Savings 102

Rates and Fees verified correct on October 22nd, 2016

Lesson 2: Learn the secret method of maximising your profit using the optimum savings model.nmoney-banking-savings

If you’re keeping up with me, you’ve seen the importance just a 1% p.a. increase to your interest rate can have on your savings account in our previous lesson . You can earn thousands more in just a couple of years if you take the time right now to find the highest interest savings account you can.

Usually, this means not just looking at that bank’s interest rate, but at the bonus interest earned on specific accounts too. Before we look at how best to leverage these bonus interest rates, let’s decode the jargon a bit:


  • Variable:
    Variable rates are subject to change over the course of your account’s lifetime. The changes are made due to flux in the economy and if the Reserve Bank of Australia (RBA) lowers or raises the industry benchmark. Not all banks change their interest rates at the same time, so some will tend to have higher/lower rates than others.
  • Standard:
    The standard variable rate is the base interest rate that an account has with no bonuses put on top. This is the minimum interest rate you can get with that account (unless rates are lowered).
  • Maximum:
    The maximum interest rate is the most you can get from the account, calculated by adding bonus interest to the standard variable rate. This rate can only be achieved by meeting the criteria for attaining that bonus interest rate.


  • Bonus Interest:
    If you meet a certain criteria, you might be awarded a bonus interest rate on top of your account’s standard one. The criteria ranges from being a new customer to loyalty bonuses for monthly deposits or having your transaction account with a specific bank.
  • Minimum Balance / Deposit:
    Few accounts require a set contribution (minimum deposit) in order to open them and others require that your funds never fall below a certain amount (minimum balance).
  • Account Fees:
    Many banks charge fees to keep account open and functioning. These fees are generally charged monthly and can be waived with some types of accounts like internet savings accounts or cash managements accounts that have over a certain amount in them or that receive a minimum monthly deposit.


  • Internet savings:
    These accounts don’t have any account fees and you can’t use the funds in them without transferring to a linked transaction account first.
  • Transaction:
    Transaction accounts are your everyday spending accounts, typically linked to a bank or debit card so that you can access your cash from ATMs, online or other forms of withdrawal access points.
  • Cash management:
    These accounts are almost a hybrid of transaction and internet savings accounts - so long as you have a sizeable bank account (typically at least AUD$5,000), you won’t pay account-keeping fees while enjoying a high interest rate and still being able to access your money through a debit/bank card, usually with free transactions as well.

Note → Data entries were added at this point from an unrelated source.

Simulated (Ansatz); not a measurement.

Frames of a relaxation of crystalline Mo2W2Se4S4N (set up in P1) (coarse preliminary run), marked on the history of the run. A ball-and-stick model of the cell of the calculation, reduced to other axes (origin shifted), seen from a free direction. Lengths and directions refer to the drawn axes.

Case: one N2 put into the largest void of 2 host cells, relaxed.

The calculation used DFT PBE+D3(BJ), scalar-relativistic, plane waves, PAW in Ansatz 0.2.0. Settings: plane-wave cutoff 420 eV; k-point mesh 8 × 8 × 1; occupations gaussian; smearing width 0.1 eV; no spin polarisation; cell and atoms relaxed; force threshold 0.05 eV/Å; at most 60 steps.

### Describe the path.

Now that you’re up to speed on the lingo, let’s get on with the learning, shall we?

The optimum savings model

If you’re new to the finance game, then you’ve likely got all your money in the one account with the one bank. Likely, that bank is the one you signed up with first and you’ve stuck with them simply because you’re not bothered to / scared of / unwilling to change. There are advantages of what you’ve been doing - you only need one login/pin code or you just have to visit the one branch / website to get all your finances sorted. But really, the limitations far outweigh any benefits you’re gonna get that way.

If you’re serious about optimizing your interest earnings, you’re going to want to switch over to the Optimum Savings Model, right now. It’s not hard, won’t take too long and you can do it all sitting / standing / lying right where you are now.

Step 1: Research & compare

Find the account with the highest maximum variable rate p.a. (more than likely an internet savings account).

Step 2: Sign up

You’ll need a few personal details like your name, date of birth (D.O.B), address and tax file number (TFN) and you might want to download that bank’s smartphone app to keep up with your finances on the go.

You’ll want to port over as much of your savings as you’re willing to put away - ideally, you won’t be taking out of this new account too much as you can only access the funds via electronic transfers.

To get the most out of this account, we suggest you put as much of your weekly / fortnightly / monthly earnings into this high interest savings account as you can; the more money you have in the account earning interest, the more interest you earn. Some banks calculate interest daily, even if they only pay it out monthly, so the more cash you have in your account for longer, the more interest you could earn. You should leave only spending money in your transaction account so that the bulk of your money is earning interest in a high interest savings account.

Step 3: Schedule

Make sure you set yourself a reminder to switch over your account at the end of its introductory rate period. You can put it in your date book, on your calendar or set up a notification with your phone. Any method is good.

Step 4: Switch

Wait until that account’s introductory bonus interest rate is exhausted, typically 4 to 6 months in. That account’s interest rate will revert to the standard variable rate which can be over 1% p.a. lower than the maximum you’ve been enjoying for the past few months.

Head back to and pick the next highest maximum variable rate to open an account with. Transfer all the funds currently sitting in the account you created in step 3 and enjoy the continued high interest earnings caused by a bumped up interest rate.

Step 5: Rinse & repeat

You’ll be getting the best interest rates on the market and your savings could grow much faster as a result, but only if you’re diligent and persistent.

At first, the interest you earn may not seem like it’s making any sort of dent in the overall scheme of things, but wait it out. Once you’re into the thousands, tens of thousands and beyond, that 1% p.a. can mean thousands of dollars earned in just a few short years.